Building and Breaking Models
If you’re a quantitative investor or trader, you build a model and then backtest it to see if it has worked in the past; if you’re like most people, you try to improve your model with repeated backtests. You’re operating under the assumption that there will be at least some modest resemblance between what has worked in the past and what will work in the future. (If you didn’t assume that, you wouldn’t backtest at all.)
But what few backtesters do after building their model is to try to break it by subjecting it to stress tests. A truly robust model should withstand every moderate attempt to break it. Only then should it be put into practice.
This article will outline some techniques for stress testing quantitative models. I use Portfolio123 to build and backtest my models. If you model using a different platform, most of what follows won’t apply, but I’ll try to explain my techniques in language that can be adapted to other platforms.

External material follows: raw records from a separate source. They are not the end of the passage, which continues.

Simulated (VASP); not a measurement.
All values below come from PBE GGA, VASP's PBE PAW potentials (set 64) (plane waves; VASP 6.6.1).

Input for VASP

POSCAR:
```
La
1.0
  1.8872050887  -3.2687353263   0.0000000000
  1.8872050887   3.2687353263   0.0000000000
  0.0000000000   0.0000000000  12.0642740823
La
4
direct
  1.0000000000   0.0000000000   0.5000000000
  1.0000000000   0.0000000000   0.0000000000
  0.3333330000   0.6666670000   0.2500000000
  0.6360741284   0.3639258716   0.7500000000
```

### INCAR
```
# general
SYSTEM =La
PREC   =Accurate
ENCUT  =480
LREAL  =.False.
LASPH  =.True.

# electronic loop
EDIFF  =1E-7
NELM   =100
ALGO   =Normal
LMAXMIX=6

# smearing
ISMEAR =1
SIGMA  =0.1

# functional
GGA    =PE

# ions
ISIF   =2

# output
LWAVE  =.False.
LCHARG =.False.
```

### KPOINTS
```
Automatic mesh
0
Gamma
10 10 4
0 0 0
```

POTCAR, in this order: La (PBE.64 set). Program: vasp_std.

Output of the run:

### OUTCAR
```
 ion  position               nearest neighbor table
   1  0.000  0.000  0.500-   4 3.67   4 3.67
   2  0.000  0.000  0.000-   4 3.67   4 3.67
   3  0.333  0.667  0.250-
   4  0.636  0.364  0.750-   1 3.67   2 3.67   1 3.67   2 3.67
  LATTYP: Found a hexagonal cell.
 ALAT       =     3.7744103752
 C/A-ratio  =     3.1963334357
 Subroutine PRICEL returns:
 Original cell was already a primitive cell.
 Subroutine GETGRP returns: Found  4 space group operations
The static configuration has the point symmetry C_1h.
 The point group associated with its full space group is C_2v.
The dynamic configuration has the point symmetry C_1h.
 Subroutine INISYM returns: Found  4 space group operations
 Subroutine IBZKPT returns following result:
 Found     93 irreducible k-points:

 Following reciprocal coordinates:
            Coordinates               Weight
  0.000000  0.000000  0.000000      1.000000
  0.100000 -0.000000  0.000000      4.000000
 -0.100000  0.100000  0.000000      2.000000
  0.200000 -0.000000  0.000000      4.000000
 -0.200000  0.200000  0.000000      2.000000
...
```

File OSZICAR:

General Guidelines for Stress Tests
Each model that one designs on Portfolio123 essentially consists of a ranking system and a universe to which it applies. One can add a lot of complexity to the model, but those are perhaps the two most important foundations. The universe consists of a root universe and then incorporates a variety of screening rules to eliminate stocks with low liquidity, high risk, low growth, high price, or whatever else you want to put in there. In order to do these tests, you must put as many of your screening and buy rules into your universe as you can. Each model then buys the top-ranked stocks according to its ranking system, and sells them when their ranking falls to a certain point, buying new stocks to replace them. The number of holdings and the sell rules are some of the things we’re going to vary to see if the models will break.
Portfolio123 offers four very different ways of testing a particular ranking system and universe. We can use:
- a screen backtest, which rebalances to equal weight every rebalance period;
- a rolling screen backtest, which holds stocks for a certain period, and one can see overlapping returns that way;
- ranking system performance, which separates the universe into quantiles according to the ranking and shows how each would have performed; and
- an actual simulation of the model, with buy and sell rules.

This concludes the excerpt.